First published: Winter 2018
The Smithsonian American Art Museum honours the life and work of Bill Traylor
Seventy years after his death and 40 years after his work came to the attention of a national audience, Bill Traylor’s (1853–1949) remarkable creative legacy is being celebrated with a major exhibition at the Smithsonian American Art Museum (SAAM) in Washington, DC. Traylor has come to be acknowledged as one of America’s most important artists, so this recognition seems long overdue. The landmark show encompasses 7,500 square feet on the museum’s first floor. For a man who spent his life in servitude and abject poverty, the exhibition goes a long way towards doing him posthumous justice.
Untitled (Yellow and Blue House with Figures and Dog), 1939, coloured pencil on paperboard, courtesy of Smithsonian American Art Museum
Opened in the Autumn of 2018 and on view until March 17, 2019, it is accompanied by and critically fleshed-out in a 444-page monograph that shares the title Between Worlds: The Art of Bill Traylor, published by SAAM in association with Princeton University Press. The book stands as a major contribution in its own right – essential reading for anyone who wants to understand American art in the twentieth century.

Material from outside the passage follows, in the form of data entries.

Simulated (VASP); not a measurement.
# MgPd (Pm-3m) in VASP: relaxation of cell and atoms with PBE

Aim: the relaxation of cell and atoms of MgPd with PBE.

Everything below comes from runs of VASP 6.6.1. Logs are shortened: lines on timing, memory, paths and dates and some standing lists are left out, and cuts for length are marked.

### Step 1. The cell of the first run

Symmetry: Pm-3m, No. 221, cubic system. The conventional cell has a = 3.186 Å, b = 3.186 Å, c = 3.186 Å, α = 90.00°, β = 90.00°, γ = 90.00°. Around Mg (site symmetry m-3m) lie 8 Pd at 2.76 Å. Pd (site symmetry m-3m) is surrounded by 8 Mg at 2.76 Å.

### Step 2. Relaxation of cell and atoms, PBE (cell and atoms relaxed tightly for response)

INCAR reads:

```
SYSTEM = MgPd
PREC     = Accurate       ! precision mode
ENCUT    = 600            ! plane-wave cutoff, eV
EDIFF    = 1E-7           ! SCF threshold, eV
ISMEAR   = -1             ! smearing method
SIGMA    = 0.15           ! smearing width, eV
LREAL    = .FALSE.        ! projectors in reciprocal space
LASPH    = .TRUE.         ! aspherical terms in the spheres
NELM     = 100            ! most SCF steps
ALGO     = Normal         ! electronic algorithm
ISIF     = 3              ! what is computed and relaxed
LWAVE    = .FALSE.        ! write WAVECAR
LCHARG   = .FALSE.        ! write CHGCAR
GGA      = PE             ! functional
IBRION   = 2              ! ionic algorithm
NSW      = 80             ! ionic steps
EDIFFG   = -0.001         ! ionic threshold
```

The project represents seven years of sustained effort on the part of Leslie Umberger, SAAM’s curator of folk and self-taught art. Except for an insightful introductory essay by contemporary artist Kerry James Marshall, Umberger is the sole author of the book, which breaks new ground in the scholarship on Traylor. In conjunction with the exhibition, Jeffrey Wolf’s informative and poetically evocative documentary film Bill Traylor: Chasing Ghosts premiered at the museum on September 30. A shorter, related film Wolf made serves as an introductory element in the exhibition.
The outlines of Traylor’s story should be familiar to anyone reasonably knowledgeable about twentieth-century American art, and especially to folk- and outsider-art audiences. And yet much of what we thought we knew of that story turns out to be wrong, or at least significantly incomplete. The exhibition and Umberger’s scrupulously researched book fill in many gaps while overturning some long-held assumptions, misinformation and misguided theories about the artist and his work.
Born into slavery in Alabama eight years before the American Civil War broke out, Traylor is known to have created more than 1000 works of art during the last decade of his life – images based on his memories, observations, daily experiences, and dreams. Most, if not all, of his surviving work dates from a crucial four-year period from 1939 to 1942. The exhibition’s 155 drawings have been carefully selected – not just for their visual strength or to reflect the range of themes he addressed – but, more importantly, for what they reveal about the artist’s life, his relationship to his place and time, and the ways in which his art changed and developed. All of these works are also included in Umberger’s book, along with a further 50 of his drawings that help shed further light on these particulars.
As an artist, Traylor was uniquely positioned in the overlap of multiple realities – cultural, social, and historical. The only known body of visual art by an American with first-hand experience of enslavement, his work offers a sometimes painfully revealing window into these overlapping worlds. A black man perpetually vulnerable in a viciously white-dominated society, he saw enormous historical changes locally and devised his own visual language for recording and commenting on them.